I thought of this question because someone joked about double-dipping their hands in the chocolate fountain at Golden Corral and boy did that invoke one of my least favorite paying-for-college memories.
Yes, someone did dip his hands into the chocolate fountain at the Golden Corral. Worse, he was a repeat offender, a man that was at least in his 30s if not older slurping it off of his fingers and all, sometimes while making eye contact with me or my coworkers. Worse, there was no enforced rule against doing so, at least at my location, so my manager just told me to let him do it, don’t make a big deal out of it, and hope he doesn’t bother anyone else.
That same manager once insisted on me making the place extra clean a little before Christmas, so they insisted that I use double the amount of cleaning bleach in the same bucket. I explained that’s not how cleaning works or how OSHA compliance works. I got a write-up. I said that wasn’t an offense that qualified for a write-up, and what they said was “thanks for the tip, I’ll find something that is. Your word against mine.”
That same manager punched me out early without telling me, because the place wasn’t perfect enough before I left over an hour late, missing my family waiting to pick me up outside by that long to go out to do holiday stuff. I did call that in on the supposedly anonymous tip line later, but you can guess what happens when an anonymous tip about wage theft is called in on a manager that already knows who would call in that tip in a “right to work” situation.
That same manager was fired a week later for embezzlement, and not the cool kind. They were writing up and firing people for months for money missing from the register. I found out when collecting my last check and noticed someone new.
My first job was working in fast food when I was 14 years old. My parents had applied for me thinking it would be a good way to make some money and get independence. None of my experiences are as bad as some comrades here, but they’re burned into my brain.
It was exhausting work for an out of shape autistic nerd, having to run like mad all day in a hot, loud kitchen. I got a dressing down once because I would clean the grease off the flat top between cooking using two hands until the halfway point, then switching to one at the end. Procedures and rules said two hands the whole time, but I regularly burned my knuckle on the clamshell top and wanted to avoid it. This was an official writing up that contributed to me losing my job, and I could not understand it at the time.
The worst of it was that everyone knew I was a kid and had school, and yet I would often get closing shifts during the week. It wouldn’t be so bad except closing didn’t have a set time. We were open late, and closing was officially at 1 in the morning, but you stayed until the job was done. You were paid for the work, but the end time would change.
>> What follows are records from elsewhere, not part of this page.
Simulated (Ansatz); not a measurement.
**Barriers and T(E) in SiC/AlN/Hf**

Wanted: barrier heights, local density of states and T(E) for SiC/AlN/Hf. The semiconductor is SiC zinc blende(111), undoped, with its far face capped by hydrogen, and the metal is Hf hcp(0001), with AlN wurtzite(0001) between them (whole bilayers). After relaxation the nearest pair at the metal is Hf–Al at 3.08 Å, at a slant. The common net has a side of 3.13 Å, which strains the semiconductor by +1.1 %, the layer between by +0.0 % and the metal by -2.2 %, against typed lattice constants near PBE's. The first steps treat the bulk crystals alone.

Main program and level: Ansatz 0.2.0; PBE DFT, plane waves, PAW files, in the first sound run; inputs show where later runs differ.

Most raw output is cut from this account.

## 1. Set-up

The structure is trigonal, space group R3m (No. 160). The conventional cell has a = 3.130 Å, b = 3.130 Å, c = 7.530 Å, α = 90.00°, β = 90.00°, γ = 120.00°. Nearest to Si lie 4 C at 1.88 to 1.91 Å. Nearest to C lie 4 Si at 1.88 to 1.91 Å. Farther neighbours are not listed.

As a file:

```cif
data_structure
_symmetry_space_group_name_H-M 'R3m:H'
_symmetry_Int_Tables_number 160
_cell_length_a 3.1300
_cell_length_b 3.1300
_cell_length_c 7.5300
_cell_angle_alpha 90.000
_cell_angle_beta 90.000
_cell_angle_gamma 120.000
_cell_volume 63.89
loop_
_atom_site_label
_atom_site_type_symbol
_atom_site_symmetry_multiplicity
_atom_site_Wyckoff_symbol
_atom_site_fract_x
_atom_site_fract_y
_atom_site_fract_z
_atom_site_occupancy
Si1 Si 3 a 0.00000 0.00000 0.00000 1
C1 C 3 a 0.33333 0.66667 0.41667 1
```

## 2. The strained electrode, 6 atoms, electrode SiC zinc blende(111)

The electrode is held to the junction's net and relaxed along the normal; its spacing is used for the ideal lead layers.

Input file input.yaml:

Despite being 14, I would without fail be tasked with being the last there, scrubbing all our equipment out, sweeping and mopping the floors, while the managers sat in the back doing book keeping. My mom would sit in the parking lot, waiting, knowing she also had to work in the morning, until I was allowed out. Usually this was about 2, sometimes closer to 3. I didn’t know enough to stand up for myself, and I couldn’t effectively anyway as a literal child, and nobody backed me up. I never had a closing shift where a coworker said “hey, I’ll take this one”.
So I’d get driven home and crash sometime around 3. I’d wake up three or four hours later and go to school, tired as fuck and unable to concentrate, and then go do it again that evening. I vividly remember how my hands just always smelled like onions and cleaning agent, no matter how often I washed them.
It’s nothing like what other comrades experienced here, and lasted only three months before I was fired, but I can still vividly remember how shit my first job was, and how early I learned capitalism will fuck you over.